Chicagoist: What changes is the SVJC proposing to the current Mobile Food Vendor Ordinance?
BK: Currently, sidewalk vendors with carts are only allowed to sell packaged frozen desserts. The new law would allow vendors to sell any food that was prepared in a licensed kitchen and wrapped up, as long as it is kept at the correct temperature on the cart. They could sell fruit cups and tamales, bagels or dumplings, and anything else a chef may conceive. The new law would also give produce stands more freedom to sell ready-to-eat produce and to set up in more neighborhoods.
Chicagoist: How can food carts help address the city’s food deserts?
BK: Food carts are the most affordable way to start a business selling food. Entrepreneurs can sell freshly prepared food affordably in their own neighborhoods. Or they can test out different locations on different days, unlike a grocery store, which has to make a huge investment in a fixed location. If the new law passes, produce stands will have more flexibility to set up shop in various food desert neighborhoods throughout the week, and they will be able to sell ready-to-eat produce. Currently, only 30 sidewalk permits are available for produce stands across the city, and they may legally sell only whole, uncooked produce, like a mango or a cucumber or a pineapple. People in Chicago are literally hungering for affordable, fresh, ready-to-eat food.
Chicagoist: Would food carts actually compete with e.a.t. spots, which are set to expand across the city? And how might e.a.t. spots help your proposal gain traction?
BK: We would love to see e.a.t. spots all over the city along with other vendors. More competition means more and better options for Chicagoans. Vendors are already selling fresh and healthy foods, like fruit salads. If the city gives the vendors permission to cut fruits and vegetables to order on carts, we will be sure to have more of the colorful, juicy, fresh fruit that gives people in neighborhoods like Little Village a refreshing treat on the go. I have also spoken with entrepreneurs who have ideas for mobile salad bars or fresh bakery carts. Who knows how many people aren’t piecing these dreams together because the law prohibits them? If customers love the e.a.t. spots, as I suspect they will, they may inspire other vendors—traditional vendors or new entrepreneurs—to serve even more healthy food on the sidewalks as well.

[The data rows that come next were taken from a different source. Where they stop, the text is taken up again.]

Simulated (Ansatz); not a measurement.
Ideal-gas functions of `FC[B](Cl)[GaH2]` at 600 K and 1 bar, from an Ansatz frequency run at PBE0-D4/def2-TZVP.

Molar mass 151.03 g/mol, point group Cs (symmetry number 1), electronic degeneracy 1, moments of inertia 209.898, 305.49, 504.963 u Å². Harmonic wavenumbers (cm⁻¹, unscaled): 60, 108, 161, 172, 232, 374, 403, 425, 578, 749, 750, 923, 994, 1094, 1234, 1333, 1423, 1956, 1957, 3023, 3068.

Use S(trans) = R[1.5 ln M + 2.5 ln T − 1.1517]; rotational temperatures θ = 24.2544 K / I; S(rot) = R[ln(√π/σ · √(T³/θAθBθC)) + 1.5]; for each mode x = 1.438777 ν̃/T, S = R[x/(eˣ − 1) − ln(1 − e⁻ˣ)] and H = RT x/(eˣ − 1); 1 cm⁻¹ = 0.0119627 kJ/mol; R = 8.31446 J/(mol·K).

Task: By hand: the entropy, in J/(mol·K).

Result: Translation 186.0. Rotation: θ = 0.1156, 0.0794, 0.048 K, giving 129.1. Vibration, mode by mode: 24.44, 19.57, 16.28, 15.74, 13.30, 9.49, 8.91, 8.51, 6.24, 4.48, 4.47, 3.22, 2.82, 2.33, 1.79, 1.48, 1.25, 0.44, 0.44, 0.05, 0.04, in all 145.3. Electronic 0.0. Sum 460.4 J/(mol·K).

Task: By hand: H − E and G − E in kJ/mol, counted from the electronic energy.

I also hope the e.a.t. spots do help build momentum for legalizing street food more broadly. They showcase some of the many wonderful aspects of legal street food: They are creating jobs for people who need them, they are serving fresh, affordable food to people on the go, and they are contributing to a vibrant, urban environment. They also demonstrate that sidewalk vendors can sell food safely, in line with the health code. There is nothing to fear and so much to favor about vendors like the e.a.t. spots. The benefits could be multiplied many times if we allowed Chicagoans to design menus and carts that are just right for their own neighborhoods.
Chicagoist: What in your opinion explains the delay of the Council's vote on the proposal, and what feedback have you received from the Mayor's Office?
BK: Some aldermen may be hesitant to take a stand on vending before elections, trying to avoid a public debate, but we hope to convince aldermen that the voters want this to happen. We also hit the summer break for City Council in August. We have heard that the Mayor’s Office is enthused about proposals like this one that make it easier for people to start small food businesses in their own neighborhoods, especially when they will be able to sell fresh, healthy foods in areas with few grocery stores.
Chicagoist: How would Alderman Maldonado’s proposal affect street vendors' livelihood?
BK: Currently, vendors operate at great risk. At any moment, a police officer or inspector could tell them to stop, throw away their food, fine them hundreds of dollars or arrest them. Vendors have told us that they hide in their homes during some times of the day, because they know a police officer who tickets vendors heavily will be outside. The new law would let these entrepreneurs operate stable businesses without fear so that they could build a future for their families.
Chicagoist: What types of foods are most vendors likely to sell under the proposed new ordinance?
BK: We can’t predict the mix of foods that will be sold, because that’s up to the innovation and creativity of Chicagoans. We have heard, however, from aspiring vendors who want to sell bagels, fresh breads, cookies, iced coffee and salads. We hope that the new ordinance will let traditional Latino vendors operate their businesses without fear so that they can sell tamales, sliced mangoes sprinkled with chili and lime and elotes to their neighbors and visitors. Neighbor Capital stands, which sell only whole produce now, could sell roasted nuts, sliced fruits and veggie snacks so that Chicagoans could get snacks as well as groceries from produce stands.
Chicagoist: How would the new ordinance affect vendors’ bottom lines?
BK: Compliance with the new ordinance would come with costs as well as benefits. Current vendors may need to invest in different carts if their current carts would not pass inspection. If they wish to make their own food, they may have to pay rent in a shared kitchen. The Street Vendors Justice Coalition is also hard at work trying to identify potential community kitchens. But we believe that the costs would be offset by the freedom to sell at any time in the location of the vendor’s choice and the savings when vendors no longer lose money on city citations. Of course, we also expect brand-new businesses to emerge to create new revenue streams. People with small budgets will finally be able to start legal micro-businesses selling food.